2 Geological Survey of Denmark and Greenland, Copenhagen, Denmark

The Sirius Passet biota is the oldest major Cambrian lagerstätte in Laurentia.  The occurrence of the trilobite Buenellus places it in the Nevadella Zone (Montezuman Stage of the Waucoban Series) of the North American standard, equivalent to series 2, stage 3 of the developing chronostratigraphic scale for the Cambrian.  The locality on the northern coast of Greenland (82°47.6' N, 42°13.7' W) preserves an assemblage of about 40 species, dominated by weakly sclerotized arthropods, including Buenaspis, Kleptothule, Pauliterminus and Isoxys; the lobopodians Kerygmachela, Pambdelurion and Hadranax; and a number of species under publication or awaiting description.  Worms include the annelid Phragmochaeta and palaeoscolecidans.  Buenellus, Halkieria evangelista and rare hyolithids and archeocyathids are the only calcareous forms.  With the exception of large Choia, the sponge fauna is undescribed; brachiopods are rare. 

Fine details of soft tissues, such as mineralized digestive glands and muscle fibres; gut traces; and limbs, are often visible. Their preservation is variable within specimens, and within and between taxa, reflecting the different life styles and taphonomic histories of the various faunal elements. 

The Sirius Passet locality lies at the transition between the southern shelf and the northern deep water trough of the trans-arctic Franklinian Basin.  The depositional setting of the lagerstätte is reminiscent of the younger Burgess Shale: the fossiliferous, fine-grained, siliciclastic sediments of the Buen Formation accumulated in close proximity to the degraded, abrupt scarp of an extensive aggradational carbonate platform (the Portfjeld Formation). Following exposure and karstification, with shedding of extensive sheets of debris and olistoliths into the trough, the carbonate platform was transgressed in the early Cambrian, with the fine-grained Sirius Passet sediments accumulating in an oxygen-deficient, sheltered pocket in the upper slope coarse-sediment bypass zone.  As the basin expanded, continued subsidence and accompanying eustatic sea-level rise caused the siliciclastic Buen Formation to drape the platform. 

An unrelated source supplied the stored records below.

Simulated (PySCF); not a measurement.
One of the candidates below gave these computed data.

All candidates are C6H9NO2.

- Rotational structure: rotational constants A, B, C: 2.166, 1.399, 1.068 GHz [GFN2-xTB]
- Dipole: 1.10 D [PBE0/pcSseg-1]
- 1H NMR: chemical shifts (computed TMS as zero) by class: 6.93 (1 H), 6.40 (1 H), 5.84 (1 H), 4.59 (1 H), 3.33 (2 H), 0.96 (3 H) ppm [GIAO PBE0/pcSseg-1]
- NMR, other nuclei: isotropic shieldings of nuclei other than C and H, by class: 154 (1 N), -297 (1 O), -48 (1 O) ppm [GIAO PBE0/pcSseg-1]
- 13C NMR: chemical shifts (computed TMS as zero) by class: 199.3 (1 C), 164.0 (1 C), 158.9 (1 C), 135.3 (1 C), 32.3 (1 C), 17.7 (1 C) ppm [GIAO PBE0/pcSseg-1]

The northern deep water trough of the Franklinian Basin forms the locus of Ellesmerian deformation with the Sirius Passet locality lying within a zone of southerly directed thrusts and folds; as suggested for the Burgess Shale, proximity to the carbonate platform probably shielded the Sirius Passet lagerstätte from pervasive deformation.  Chloritoid porphyroblasts indicate temperatures in excess of 300 ˚C.